Last week, I overheard one woman tell another, “I’m having a hard time with him lately. When he goes to his dad’s, it’s anything goes. Then when he comes back to me he doesn’t listen and has a horrible attitude. And I have to be the bad guy.”
This past weekend, I heard a father (different family entirely) say, “I get so little time with my kids. I don’t want to spend it enforcing rules! I want them to be carefree and have fun so they have happy memories of their visits with me.”
I clearly see both sides of this all-too-common scenario. Mom feels like Dad is undermining her efforts to raise a respectful young man. Dad doesn’t want to risk spoiling a few precious hours over a non-life-threatening infraction”. Tempers flare as Mom asserts, “He needs structure!” And Dad argues, “Let them have some fun!” …And they’re both right.
This is why co-parent communication is so important. If Mom and Dad don’t talk about behavioral issues and agree on certain boundaries, what messages do their children receive? Is Mom “overbearing”? Is Dad “irresponsible”? Will they come to believe that Mom is the only rule-abiding person in the world (anything goes everywhere else)? Will they eventually see their father as unworthy of respect because he doesn’t insist on respectful behavior? (And if this is the case, will Dad assume that Mom is a poor/alienating parent because the kids’ behavior is out of control?) Will they easily learn the ropes in their two homes and act accordingly? Or will they get in more trouble with Mom because they have a hard time adjusting from “carefree” to “structure-and-consequences” in the minutes it takes to pickup/dropoff? Will they feel so conflicted that they want to choose one parent over the other?

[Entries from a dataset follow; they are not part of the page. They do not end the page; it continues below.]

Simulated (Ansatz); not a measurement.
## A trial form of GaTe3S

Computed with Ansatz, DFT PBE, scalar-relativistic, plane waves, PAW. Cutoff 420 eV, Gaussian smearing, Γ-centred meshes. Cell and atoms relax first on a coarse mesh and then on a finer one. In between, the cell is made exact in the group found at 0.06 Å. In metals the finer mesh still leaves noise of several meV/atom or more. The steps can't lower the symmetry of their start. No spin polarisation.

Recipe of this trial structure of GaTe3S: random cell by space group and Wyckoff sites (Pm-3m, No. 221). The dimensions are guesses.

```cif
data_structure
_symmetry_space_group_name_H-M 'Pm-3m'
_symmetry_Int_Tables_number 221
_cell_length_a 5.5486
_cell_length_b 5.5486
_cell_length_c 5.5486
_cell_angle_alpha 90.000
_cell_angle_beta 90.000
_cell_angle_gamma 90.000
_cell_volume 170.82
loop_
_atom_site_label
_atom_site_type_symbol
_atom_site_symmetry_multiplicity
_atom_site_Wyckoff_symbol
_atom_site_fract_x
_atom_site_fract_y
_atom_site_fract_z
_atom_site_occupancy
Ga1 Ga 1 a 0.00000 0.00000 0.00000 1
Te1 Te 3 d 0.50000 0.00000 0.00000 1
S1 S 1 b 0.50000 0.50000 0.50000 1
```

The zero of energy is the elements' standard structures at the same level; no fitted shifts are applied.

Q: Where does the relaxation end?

And the issue doesn’t end at Mom’s/Dad’s house. What about the community within which the children interact? Yesterday, while relaxing on the beach, a hyper 6ish-year-old ran through our “camp” on more than one occasion. As he gleefully kicked up sand, he trampled on Drake and Josh’s towels as well. Upon returning to his own blanket, he was greeted by a smiling gentleman who had witnessed the boy’s disrespectful behavior and yet said nothing of it. As I brushed the sand off my reading material, I wondered if that was a divorced dad behind me. At first I was angry, then sympathetic. It’s only sand and water, I rationalized. I’ll keep my comments to myself and let the boy and his father enjoy the holiday.
Guilty as charged: I silently put another log on this fire.